Authors: | Sam Watson [aut, cre], Yi Pan [aut] |
Maintainer: | Sam Watson <[email protected]> |
License: | GPL (>= 2) |
Version: | 0.3.6 |
Built: | 2024-12-17 22:35:41 UTC |
Source: | CRAN |
Optimal design analysis algorithms for any study design
that can be represented or modelled as a generalised linear
mixed model including cluster randomised trials, cohort
studies, spatial and temporal epidemiological studies, and
split-plot designs. See
<https://github.com/samuel-watson/glmmrBase/blob/master/README.md>
for a detailed manual on model specification. A detailed
discussion of the methods in this package can be found in
Watson, Hemming, and Girling (2023)
<doi:10.1177/09622802231202379>.
glmmrOptim
provides algorithms for identifying (approximately) c-optimal experimental designs for experiments described by a generalised linear mixed model.
glmmrOptim provides algorithms for identifying (approximately) c-optimal experimental designs for experiments described by a generalised linear mixed model. Each data row constitutes an observation, which can be grouped into experimental units. The aim is to then find either the discrete subset of experimental units, or the optimal weights on each unit, to minimise the GLS variance criterion. There are four main algorithms:
Reverse greedy search. This combinatorial algorithm starts from the complete set of experimental units and successively removes the unit that minimises the variance until the target sample size is reached.
Local search. This combinatorial algorithm starts from a design of the target sample size and successively swaps units that minimise the variance until no improving swap can be made.

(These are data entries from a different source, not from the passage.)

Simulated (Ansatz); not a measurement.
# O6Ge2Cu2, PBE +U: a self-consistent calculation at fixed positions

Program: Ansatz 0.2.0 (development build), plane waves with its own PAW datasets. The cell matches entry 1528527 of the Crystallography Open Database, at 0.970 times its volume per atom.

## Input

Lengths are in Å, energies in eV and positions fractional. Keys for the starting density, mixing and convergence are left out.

Optimal weights for uncorrelated experimental units. A second-order cone program is used to determine the optimal experimental weights for each unit, where the units are uncorrelated with one another.
Optimal mixed model weights. An algorithm base on the mixed model weights is used to identify the optimal experimental weights, units may be correlated.
The package also provides support for finding the optimal rounding of weights to integers. Robust optimal experimental designs can be identified by including multiple plausible models in the algorithms.
The glmmrOptim package uses the glmmrBase package for model specification and calculation.
The package is still in development and there may still be bugs and errors. While we do not expect the general user interface to change there may be changes to the underlying library as well as new additions and functionality.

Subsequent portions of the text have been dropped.